Opening arguments in the trial of a member of the notorious Islamic State kidnap and murder cell known by its hostages as “The Beatles” started Wednesday in a federal court in Alexandria, Virginia.

El Shafee Elsheikh, a British citizen, is charged with involvement in the killings of American journalists James Foley and Steven Sotloff and aid workers Peter Kassig and Kayla Mueller.

Elsheikh and another British national, Alexanda Kotey, were captured in 2018 by U.S.-backed Kurdish forces in Syria. They were held in Iraq before being extradited to the U.S. in 2020 to stand trial in federal court.

Kotey pleaded guilty in September 2021 to the murders of Foley, Sotloff, Mueller and Kassig. He will be sentenced in April.

Elsheikh chose to fight the charges. He is accused of conspiracy to commit hostage-taking, hostage-taking resulting in death, conspiracy to murder U.S. citizens, and conspiracy to provide support to a terrorist organization.

The pair are accused of overseeing the places the hostages were held and coordinating ransom negotiations, U.S. authorities say.

Both allegedly took part in a “prolonged pattern of physical and psychological violence against hostages,” which included waterboarding, electric shocks and mock executions, Agence France-Presse reported.

The charges carry a potential death penalty, but U.S. prosecutors have told Britain they will not seek that sentence.

Terrorism expert Seth Frantzman said the trial in Alexandria was seen as an exception. Those involved in kidnaps, killings and terror activity are rarely extradited to face trial in the country where their victims were from.

The so-called “Beatles” cell was allegedly involved in the abductions of at least 27 people in Syria from 2012 to 2015. The hostages created the moniker based on the accents of their captors.

Their hostages — journalists and aid workers — came from several countries, including the U.S., Britain, Denmark, France, Japan, Norway and Spain.

Mohamed Emwazi, a British citizen who oversaw the killings of some of those hostages, died in a drone strike in 2015. Aine Davis, the fourth member of the group, was convicted in Turkey in 2017 on terrorism charges and sentenced to 7½ years in prison.

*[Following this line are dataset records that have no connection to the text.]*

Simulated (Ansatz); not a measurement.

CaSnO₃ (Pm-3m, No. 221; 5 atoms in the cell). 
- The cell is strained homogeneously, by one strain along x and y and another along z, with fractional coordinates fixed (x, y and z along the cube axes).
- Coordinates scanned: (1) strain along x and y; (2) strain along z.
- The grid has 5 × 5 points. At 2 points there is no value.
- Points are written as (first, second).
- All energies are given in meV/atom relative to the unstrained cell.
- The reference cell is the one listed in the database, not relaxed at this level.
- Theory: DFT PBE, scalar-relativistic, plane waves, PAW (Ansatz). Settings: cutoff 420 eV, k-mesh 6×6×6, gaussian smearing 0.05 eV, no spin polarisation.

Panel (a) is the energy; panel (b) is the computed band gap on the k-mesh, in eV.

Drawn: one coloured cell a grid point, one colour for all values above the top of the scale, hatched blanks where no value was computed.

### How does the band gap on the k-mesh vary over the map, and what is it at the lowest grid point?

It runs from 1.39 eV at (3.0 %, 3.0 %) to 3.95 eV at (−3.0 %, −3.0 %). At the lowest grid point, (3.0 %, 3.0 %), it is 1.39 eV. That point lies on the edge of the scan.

Defense arguments rejected

Elsheikh’s lawyers attempted to have the charges thrown out before trial, arguing that Elsheikh and Kotey had made confessions under duress. The legal team has said the killings were planned and carried out by Emwazi at the behest of the IS leadership.

But a judge rejected those arguments, saying evidence showed that confessions made both to government interrogators and to journalists were made freely.

Defense attorney Edward MacMahon called Elsheikh “a simple ISIS fighter” in his opening statement on Wednesday, using another term for IS, which is also known as ISIL.

“Mr. Elsheikh was not a member of the ‘Beatles’ and not involved in the kidnapping, torture and deaths of any of these individuals,” he said.

The James W. Foley Legacy Foundation applauded U.S. authorities for holding Kotey and Elsheikh accountable for their alleged crimes.

“Hostage takers, like Kotey and Elsheikh, must be held accountable to deter further hostage-taking. Too often captors of U.S. nationals evade arrest and indictment, and therefore never face justice,” the foundation said in a statement Tuesday.

Ricardo Garcia Vilanova, a Spanish photographer held captive by IS for six months in 2014, told Agence France-Presse on Tuesday that “torture and murder were daily occurrences” in an atmosphere of “sadism.”

American freelance journalist Foley was in Syria to report on the conflict, He and British photographer John Cantlie were kidnapped together as they left an internet café in late 2012.

Footage released by the IS group in August 2014 showed Foley being killed. Videos of the killings of Sotloff in September and Kassig in November followed. Aid worker Mueller is believed to have been killed in 2015.

Cantlie appeared in several IS propaganda videos, the last in Mosul. But he has not been located since the military defeat of IS in 2019. That same year, British and Syrian Kurdish officials said he could still be alive.

Positive sign

Experts say bringing those allegedly responsible for killing U.S. citizens and others to the U.S. to stand trial is a positive sign.

“If the U.S. can get convictions against ISIS members, it may at least give us a record of prosecution and determination of some facts that can serve as a symbolic sentence for the crimes against humanity this group carried out,” said Frantzman, author of the book After ISIS.

Most IS members were not prosecuted, even though thousands of have been captured, he added.

“The prosecution of El Shafee Elsheikh is important because it is also symbolic,” Frantzman said. “Like the war crimes prosecutions after the Holocaust, it is important to bring at least a few suspects to court to prove beyond a reasonable doubt that they committed the acts they are accused of.”

Some information for this report came from Reuters and Agence France-Presse.